For example running this:
seqtk subseq reads-of-size-35-GB.fq list-of-size-20-GB.txt > output.fq
on a computer with 16GB RAM will produce this error messge "Segmentation fault (core dumped)".
The expected behavior would be to end graciously with a message like "not enough memory" and so on!
The stk_reg_read()
function which allocates the hash for the sequence IDs uses the malloc()
and realloc()
system calls but does not check to see if they failed (return NULL
).
Because you loaded a file bigger than your RAM size, it failed. The simplest solution is to break your list.txt
file into smaller pieces and do them one at a time. You can use the Unix split
command to do that.
Unfortunately it is not possible to split the 'list.txt' because SeqTK is run as part of a automatic pipeline (that is https://github.com/ndaniel/fusioncatcher ) on servers which run in parallel other tasks/jobs. Also splitting the 'list.txt' incurs a penalty time. Therefore the free memory available on the server is changing all the time and it makes it impossible to predict it beforehand if SEQTK has enough free memory or not.
The right way to fix this bug is to check the return code of malloc() and realloc() in SeqTK and throw a nice error message with an exit error code.
@ndaniel Sure - an error code would be good practice - but fusioncatcher will still fail?
Another option is to use grep -f -F list.txt -A 3 file.fastq
@ndaniel Sure - an error code would be good practice - but fusioncatcher will still fail?
Usually SeqTK will become a zombie process and it will refuse in many cases to die for hours (and even days) afterwards when it was not able to allocate memory successfully. Therefore the pipeline which is using it will also hang in a zombie mode for hours and days because of it.
Another option is to use grep -f -F list.txt -A 3 file.fastq
At first glance it looks to me that this might not work on all FASTQ files, like for example the FASTQ files which have had their ids compressed using lossy compression (e.g. read id is AAA). I have had already a replacement in place when SeqTK fails, that is extract_short_reads.py, but this is slower then SeqTK. Therefore there is no need for workarounds. It would be nice if the bug would just be fixed!
@ndaniel yes it would be good if it failed correctly so you could fallback onto your python script.
but given you know how much RAM you have, can you just fallback when you know the size of the list.txt
file is too big?
also, i don't think making the read IDs shorter will help, because the code uses a fixed length hashing string to store the IDs.
but given you know how much RAM you have, can you just fallback when you know the size of the list.txt file is too big?
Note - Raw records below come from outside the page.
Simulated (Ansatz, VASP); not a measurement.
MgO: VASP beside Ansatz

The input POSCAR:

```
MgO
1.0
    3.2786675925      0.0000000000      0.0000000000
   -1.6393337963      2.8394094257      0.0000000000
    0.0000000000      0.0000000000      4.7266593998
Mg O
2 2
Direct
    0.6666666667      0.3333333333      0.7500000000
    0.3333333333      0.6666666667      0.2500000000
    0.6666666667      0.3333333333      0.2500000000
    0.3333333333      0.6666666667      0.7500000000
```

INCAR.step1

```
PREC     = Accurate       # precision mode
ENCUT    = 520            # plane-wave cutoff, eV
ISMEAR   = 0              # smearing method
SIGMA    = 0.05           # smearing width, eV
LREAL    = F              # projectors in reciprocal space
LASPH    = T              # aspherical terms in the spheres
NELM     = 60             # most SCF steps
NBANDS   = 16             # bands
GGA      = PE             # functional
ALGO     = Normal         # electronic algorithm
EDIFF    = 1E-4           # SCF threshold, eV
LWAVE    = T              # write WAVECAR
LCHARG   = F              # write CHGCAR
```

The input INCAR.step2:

No. It is impossible to predict how much available free RAM is at a given time in the future on a server which runs/starts/stops simultaneously several tasks/programs.
also, i don't think making the read IDs shorter will help, because the code uses a fixed length hashing string to store the IDs.
Yes, it does help according to my tests.
seqtk subseq reads-of-size-35-GB.fq list-of-size-20-GB.txt > output.fq
Since the whole IDs list needs to be stored in RAM, a memory efficient data structure like _BloomFilter_ could be used for checking the existence of a ID. And this probabilistic data may has false positives but does not has false negatives, so we can use the subtract (IDs not in sequence file) to ensure the correctness.
This needs more steps:
- compute the substract
- construct the bloom filter with substract
- extract sequences not in the substract
_update_: the step 1 needs read whole IDs too!!! so this may be not a good solution.
@shenwei356
For now I am using this extract_short_reads.py for cases when the reads ids do not fit in the memory and it works well BUT it is slower than SeqTK.